Exeter coach's idea to improve rugby's spectacle is doomed to fail unless sides also abandon rigid, kick-based game plans

Scrums will remain predictable as long as sides can replace all of their forwards during a match, preventing fatigue - Rob Baxter's grand plan for scrums is wrong — rugby is not a pushing contest
Scrums will remain predictable as long as sides can replace all of their forwards during a match, preventing fatigue Credit: Graham Hunt/Shutterstock

Last week, Exeter’s director of rugby, Rob Baxter, called for the scrum to be a “genuine pushing contest” to make the game more exciting for spectators.

He said: “In the past it’s been too easy to not have a scrum contest. It should be pinning down 16 guys … and making it a genuine pushing contest, which is a fatiguing element for big forwards.”

He continued by adding: “It can be over in three seconds because someone dives on the floor ... Let’s get to a scrum contest first and that will open everything else up.”

While acknowledging Baxter’s right to have whatever opinion he wants about any aspect of rugby, there are gaping flaws in this reasoning.
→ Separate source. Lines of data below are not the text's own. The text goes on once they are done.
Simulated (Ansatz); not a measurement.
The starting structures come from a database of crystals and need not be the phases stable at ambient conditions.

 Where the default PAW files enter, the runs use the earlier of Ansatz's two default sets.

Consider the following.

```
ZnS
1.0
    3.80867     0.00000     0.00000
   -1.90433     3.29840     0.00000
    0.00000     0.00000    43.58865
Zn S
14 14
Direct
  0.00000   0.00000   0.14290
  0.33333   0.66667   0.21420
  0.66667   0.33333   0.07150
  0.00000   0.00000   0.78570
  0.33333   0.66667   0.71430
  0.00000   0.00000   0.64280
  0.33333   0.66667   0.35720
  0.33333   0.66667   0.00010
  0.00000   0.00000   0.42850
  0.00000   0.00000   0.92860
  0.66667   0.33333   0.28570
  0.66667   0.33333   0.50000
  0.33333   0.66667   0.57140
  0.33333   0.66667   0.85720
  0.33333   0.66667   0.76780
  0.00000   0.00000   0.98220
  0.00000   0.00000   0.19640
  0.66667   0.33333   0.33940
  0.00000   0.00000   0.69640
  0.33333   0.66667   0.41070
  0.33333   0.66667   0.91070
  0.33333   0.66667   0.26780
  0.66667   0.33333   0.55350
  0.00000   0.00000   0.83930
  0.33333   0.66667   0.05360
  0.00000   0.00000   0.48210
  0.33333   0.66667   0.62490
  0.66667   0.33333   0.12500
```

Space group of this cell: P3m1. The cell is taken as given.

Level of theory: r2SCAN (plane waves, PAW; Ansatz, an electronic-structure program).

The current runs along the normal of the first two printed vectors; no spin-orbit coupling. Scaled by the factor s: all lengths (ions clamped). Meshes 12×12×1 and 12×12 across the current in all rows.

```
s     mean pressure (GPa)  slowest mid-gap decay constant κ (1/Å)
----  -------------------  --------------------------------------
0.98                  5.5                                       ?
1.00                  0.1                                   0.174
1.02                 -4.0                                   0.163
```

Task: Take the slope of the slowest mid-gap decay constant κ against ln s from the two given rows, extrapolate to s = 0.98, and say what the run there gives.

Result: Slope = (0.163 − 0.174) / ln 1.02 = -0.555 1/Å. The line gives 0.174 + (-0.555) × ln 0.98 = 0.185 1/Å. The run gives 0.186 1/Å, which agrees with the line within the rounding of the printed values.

Scrums in themselves are enthralling to few. They are generally only tension-filled when they are close to the opposition line or when there is a chance of a penalty in the dying minutes of a close game. The rest of the time they are incomprehensible to the many – and that includes most referees.

The premise is that if every scrum is an all-out shoving contest, forwards would tire and be unable to cover as much of the field, creating more space to be used by others.

However, you cannot be sure there will be enough scrums in a game to produce this effect. Last season’s Six Nations game between Ireland and France – said by many people to have been one of the best Six Nations games ever played – had just five scrums. It is the intent to attack that creates sustained excitement for most people, not the narrower confines of a contest that, at its heart, is between the two front rows. Even if you could create this scenario, you cannot be sure that teams who now play to rigid game-plans will run the ball and not just proceed with planned kicks.

Remember what led us to the present situation. A decade ago, when referees did not require a strike from the hooker and the ball was often fed into the back row, it was just a pushing contest. This led to one in three scrums resulting in a penalty and the rugby public complained loudly. World Rugby introduced a mandatory strike for the hooker and the present scrum:penalty ratio has dropped to one in five. The scrum is more often being used as it was intended – a way of restarting the game.

When you make scrums just about pushing, and not about winning and using the ball, you get the very outcome about which Baxter complains. Teams that are pushed backwards are almost always penalised, sometimes even if they technically have not actually committed an offence. To stop this happening, the front row that is under pressure dives on the floor, knowing that there is at least a chance the referee will penalise the other front row. This works, because virtually no referees at elite level have played in the front row and they simply assume and guess. How would Baxter prevent this ineluctable pattern of reasoning and action?

To worsen matters, during this contest the backs are completely redundant and given the vast majority of scrum penalties result in either a kick at goal or a kick to touch with the resulting throw-in, they are left kicking their heels for the subsequent play as well.

Unlike any other part of the game, when a team is beaten at the scrum they can be penalised just for not being as good as their opponents. They can get bested in the line-out and all that happens is they lose the ball. This dissuades teams from playing rugby in their own half. If they knock the ball on, they risk giving away three points from a kickable penalty. It actually goes further; the opposition can knock the ball on in their half, push them back at the scrum and get three points from the inevitable penalty.

The only way to achieve Baxter’s vision is to change the substitution laws. Previously, the fatigue effect was achievable and happened. You cannot do this when you can, literally, change all eight forwards if you are prepared to take that gamble with your bench. Make scrums more important as penalty vehicles and see how many teams mirror the Springboks and choose a 7-1 forwards-to-backs split on the bench.

It is this point that really requires addressing for the fatigue factor to work consistently. Not only would forwards get tired having to play 80 minutes; they would have to lose bulk. That way you might reverse the seemingly inexorable trend towards size and brute power. Unfortunately, this option is instantly dismissed as dangerous in today’s game, even though no evidence is provided to back this reflexive retort.